Sam Ogozalek | Special Projects Editor

Syverud gave reports on Invest Syracuse fundraising and the university’s budget.

Faculty hired at Syracuse University will soon have to undergo mandatory criminal background checks.

Provost Michele Wheatly announced the policy change Wednesday during her report to the University Senate during its first meeting of the fall semester.

Chancellor Kent Syverud also spoke to senators about a range of issues, including Invest Syracuse fundraising and the university’s budget. 

Here are three takeaways from their reports to the Senate: 

Criminal background checks



Background checks have been required only for staff hires at SU for years. But that’s now changing.

Starting this fall, faculty candidates will need to submit to background checks, Wheatly said. People applying for faculty positions with a start date of Jan. 1, 2020 will be affected. The Academic Affairs Office will oversee the background check process.

“Eventually, we will move toward background checks for existing faculty,” she said. Wheatly did not exactly detail how or when that will take place.

Staff background checks have been required since October 2016, she said.

The faculty policy change was first discussed during an April Senate meeting. The Senate’s Committee on Academic Freedom, Tenure and Professional Ethics presented the proposal. 

Wheatly said Wednesday that many of the committee’s recommendations are included in the new background check policy.

Senator Margaret Susan Thompson asked Wheatly if SU will consider the severity of the crime a candidate was convicted of when conducting a background check.

The provost said that convictions will be reviewed on a case-by-case basis for each candidate. SU will consider what a given crime was and when it occurred, among other things.

“The procedure that we use is intentionally designed to not discriminate against any existing faculty member or faculty candidate about their intellectual thoughts,” she also said.

Fundraising, budget

The university raised more than $163 million last year, Syverud told the Senate. 

“That’s the most funds ever raised over one year in our history,” he said. 

As of June 30, Syverud said $31 million was raised for Invest Syracuse’s “tuition rebase and cost reduction goals.” SU also surpassed its two-year Invest Syracuse goal of raising $40 million for financial aid to support socioeconomic diversity. 

Invest Syracuse is a five-year, $100 million fundraising plan that the university launched in 2017. The initiative includes a $3,300 undergraduate tuition premium, which took effect last fall. Members of the Class of 2022 will pay more than $13,000 in tuition premium fees if it takes them four years to graduate.

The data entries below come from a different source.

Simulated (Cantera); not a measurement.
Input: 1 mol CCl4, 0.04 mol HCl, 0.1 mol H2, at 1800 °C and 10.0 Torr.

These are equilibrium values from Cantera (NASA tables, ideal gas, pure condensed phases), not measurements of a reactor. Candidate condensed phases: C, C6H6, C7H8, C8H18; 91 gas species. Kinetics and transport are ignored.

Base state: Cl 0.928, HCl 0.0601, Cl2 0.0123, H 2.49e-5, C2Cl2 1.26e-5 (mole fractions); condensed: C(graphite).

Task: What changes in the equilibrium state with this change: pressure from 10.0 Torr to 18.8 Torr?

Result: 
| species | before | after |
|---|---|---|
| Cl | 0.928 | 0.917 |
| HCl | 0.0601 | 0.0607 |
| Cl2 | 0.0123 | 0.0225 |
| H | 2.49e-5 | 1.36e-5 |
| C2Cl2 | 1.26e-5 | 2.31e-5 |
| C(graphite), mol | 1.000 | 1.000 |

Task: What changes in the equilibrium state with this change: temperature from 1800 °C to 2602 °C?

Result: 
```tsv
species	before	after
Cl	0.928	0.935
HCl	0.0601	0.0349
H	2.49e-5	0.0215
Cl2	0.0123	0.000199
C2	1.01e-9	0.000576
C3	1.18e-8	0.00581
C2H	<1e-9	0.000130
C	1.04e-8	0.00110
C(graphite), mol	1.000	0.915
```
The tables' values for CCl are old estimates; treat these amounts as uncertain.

When first launched, SU officials said Invest Syracuse would collect $30 million in “administrative spending” cuts, $30 million in tuition premium money and $40 million in fundraising.

As of the end of the last fiscal year, SU was running a balanced budget, Syverud said. 

‘Ideologically uniform’

Syverud spoke at length about free speech on college campuses and how he thinks SU must prepare for a “challenging election year” in 2020.

“If our students are going to learn or going to seek knowledge and to grow, I think they need to be exposed to a true range of views,” Syverud said. “Not a rigidly enforced and homogenous orthodoxy.” 

“That exposure is very difficult to achieve at a university or in a department where the faculty are too ideologically uniform,” he said. 

Syverud said he thinks SU needs to be “more attentive to this issue.” There are members of the Board of Trustees who support him on this topic, he said. He did not name who.

Senator Mark Rupert asked Syverud if he was suggesting affirmative action for conservative scholars. 

The chancellor replied no, instead saying he thinks the university has to make sure it’s seeking a full range of perspectives because, if not, the space for free speech may shrink. 

“We need to talk about how we assure that views can be expressed on campus,” Syverud said.